Nations around the world solemnly noted the 10th anniversary this spring of the Rwandan genocide in which some 800,000 people were slaughtered. In the midst of the commemorations, the Sudanese government was sponsoring and taking part in the killing of tens of thousands of its own citizens in its Darfur region.
Sudan is not the only country in the area plagued by civil war. Three nations in central Africa's Great Lakes region -- Burundi, Rwanda and the Democratic Republic of the Congo (formerly Zaire) -- have suffered ethnic conflicts for a decade. The weekend massacre of at least 160 Tutsis who fled Congo for a U.N. camp in neighboring Burundi is the latest example, one that threatens to reverse promising steps toward peace.
Thousands attended burials of the victims Monday near the massacre site, and the Burundi government said it would allow the establishment of a secure camp farther from the border. The vulnerability of the camp overrun Friday night should have been clear to the U.N. and, especially, to the government in Bujumbura, Burundi's capital.
A hard-line Hutu rebel group, the sole holdout from the process that brought a tentative peace to Burundi, claimed responsibility for the attack, which it said was aimed at Burundian soldiers and Congolese Tutsi militia hiding at the camp -- a ludicrous claim considering that most of the victims were women and children killed with grenades, machetes or guns. Some survivors and Burundi officials said Hutu extremists based in Congo joined the rebel assailants.

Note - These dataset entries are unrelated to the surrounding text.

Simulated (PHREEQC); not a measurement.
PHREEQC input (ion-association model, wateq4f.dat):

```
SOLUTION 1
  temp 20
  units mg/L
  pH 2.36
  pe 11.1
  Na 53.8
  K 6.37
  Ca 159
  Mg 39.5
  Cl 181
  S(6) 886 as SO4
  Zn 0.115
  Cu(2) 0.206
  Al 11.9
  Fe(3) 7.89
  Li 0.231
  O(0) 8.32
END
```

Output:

The United Nations did not have its own soldiers protecting the camp, which -- with others nearby -- shelters perhaps 25,000 Congolese who have crossed the border since June. U.N. officials understand that locating camps farther from borders increases safety, but doing so is difficult because refugees seek to be close to their homes to cross back and forth when possible. The primary responsibility for safety rests with the host government, in this case Burundi.
The attack threatens attempts to restore peace in Congo and to hold elections in Burundi to create a government that would share power between the Hutu majority and Tutsi minority. It will be up to leaders in nations like Nigeria and South Africa to press Rwanda not to carry out its threat to invade Congo to avenge the killings. Nations in the region that forged the tentative agreement for Burundian elections also should emphasize the need to follow through. Africa gets little help from the outside world, as was clear in Rwanda when Hutus massacred Tutsis and is evident now in Sudan. It needs regional agreements to stop killers from crossing borders and requires armies with training and equipment to enforce the pacts.